And SeaBED addressed another question too: could an autonomous submarine get data from beneath an ice sheet?
“This partnership between the scientific and engineering fraternities has been a real confidence builder,” says Dr. Jeremy Wilkinson, one of the study’s co-authors, from from the British Antarctic Survey (BAS). “That goes for both funders and the scientific community at large. There’s now a belief that, yes, it is possible to send off a robotic sub under the ice and believe that it will come back to you with the data you’ve asked for.”
Like a giant air conditioner for the Earth, the icy Arctic and Antarctic help regulate the climate, but they also indicate how it behaves. To climate scientists studying global warming, their ice changes can act like a canary in a coal mine.
But monitoring the thickness of sea ice, particularly in the Antarctic, isn’t simple. Space satellites can help us discern the difference between ice and water, but measuring actual thickness remains difficult.
In the Arctic, some of this task has been carried out by nuclear submarines traveling beneath the ice. Since the shortest route from the Pacific to the Atlantic involves an Arctic journey, these subs have inadvertently and intentionally collected detailed reports on ice thickness going back half a century using their built-in sonar. Since 1980, Arctic ice lost about 40% of its thickness.
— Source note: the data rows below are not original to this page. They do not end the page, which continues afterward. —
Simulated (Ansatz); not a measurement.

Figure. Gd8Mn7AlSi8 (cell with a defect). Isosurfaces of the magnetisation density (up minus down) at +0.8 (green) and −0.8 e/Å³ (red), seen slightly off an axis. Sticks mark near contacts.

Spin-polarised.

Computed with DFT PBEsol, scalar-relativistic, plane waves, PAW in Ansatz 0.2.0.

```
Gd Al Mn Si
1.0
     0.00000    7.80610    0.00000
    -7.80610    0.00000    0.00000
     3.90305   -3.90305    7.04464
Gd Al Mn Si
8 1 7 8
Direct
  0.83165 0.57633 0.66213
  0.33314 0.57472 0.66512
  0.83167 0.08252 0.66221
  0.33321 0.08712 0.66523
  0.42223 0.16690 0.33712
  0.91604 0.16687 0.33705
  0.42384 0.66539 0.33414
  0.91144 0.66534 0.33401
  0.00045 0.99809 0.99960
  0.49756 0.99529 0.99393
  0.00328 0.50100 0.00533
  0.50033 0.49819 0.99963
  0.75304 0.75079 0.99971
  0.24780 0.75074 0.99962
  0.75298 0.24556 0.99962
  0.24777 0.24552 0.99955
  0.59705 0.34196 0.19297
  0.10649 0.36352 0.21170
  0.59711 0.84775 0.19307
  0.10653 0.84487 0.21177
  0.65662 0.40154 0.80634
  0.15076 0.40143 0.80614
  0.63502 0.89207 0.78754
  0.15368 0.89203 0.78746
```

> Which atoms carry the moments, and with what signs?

The Antarctic is different. Due to a 1961 agreement called the Antarctic Treaty, which demilitarized the area to ensure that it would remain free of nuclear tests and radioactive waste disposal, subs can’t travel there. As a result, scientists must rely on alternative techniques for measuring ice thickness.
The most common of these involves drilling through the ice and taking measurements by hand. It’s time-consuming work and can prove imprecise, and focuses on areas where ships can travel, which tend to include thinner ice. The resulting data is full of holes.
“That’s where SeaBED comes in,” Dr. Wilkinson says. “And it’s changing everything.”
Robotic subs (also called Autonomous Underwater Vehicles—or AUVs) have been around for decades now, but they’ve never previously been used under ice like this. This is because of the challenges posed by icy conditions.
“The big difference between ice and open water is that, with open water, if something goes wrong the AUV it will just float to the surface,” says Hanumant Singh, an engineering scientist at Woods Hole Oceanographic Institution, and one of the designers of SeaBED. “In the case of being under ice, there is no way this can happen. Even if you can find the sub, it may be incredibly hard to reach it.”
That’s not the only challenge of operating an AUV under thick ice. While Google’s self-driving cars may have to deal with varying amounts of traffic, they don’t have to deal with the roads themselves shifting on a continuous basis.
Sea ice, on the other hand, is very dynamic and can move tens of kilometers in a single day. A hole drilled to allow an AUV underwater can quickly close or shift location.
Making things even more challenging is the fact that only minuscule amounts of data can be sent to the sub from its human operators. All information is conveyed using sound, via an acoustic modem, which becomes unusable when the sub is a certain distance away, or trapped under enough ice.
When the connection does work, in most cases, data transfer is limited to just 32 bytes per minute. The Rosetta spacecraft, which last month landed on the 67P/Churyumov–Gerasimenko comet, can communicate with Earth about 13 times faster, at around 420 bytes per minute.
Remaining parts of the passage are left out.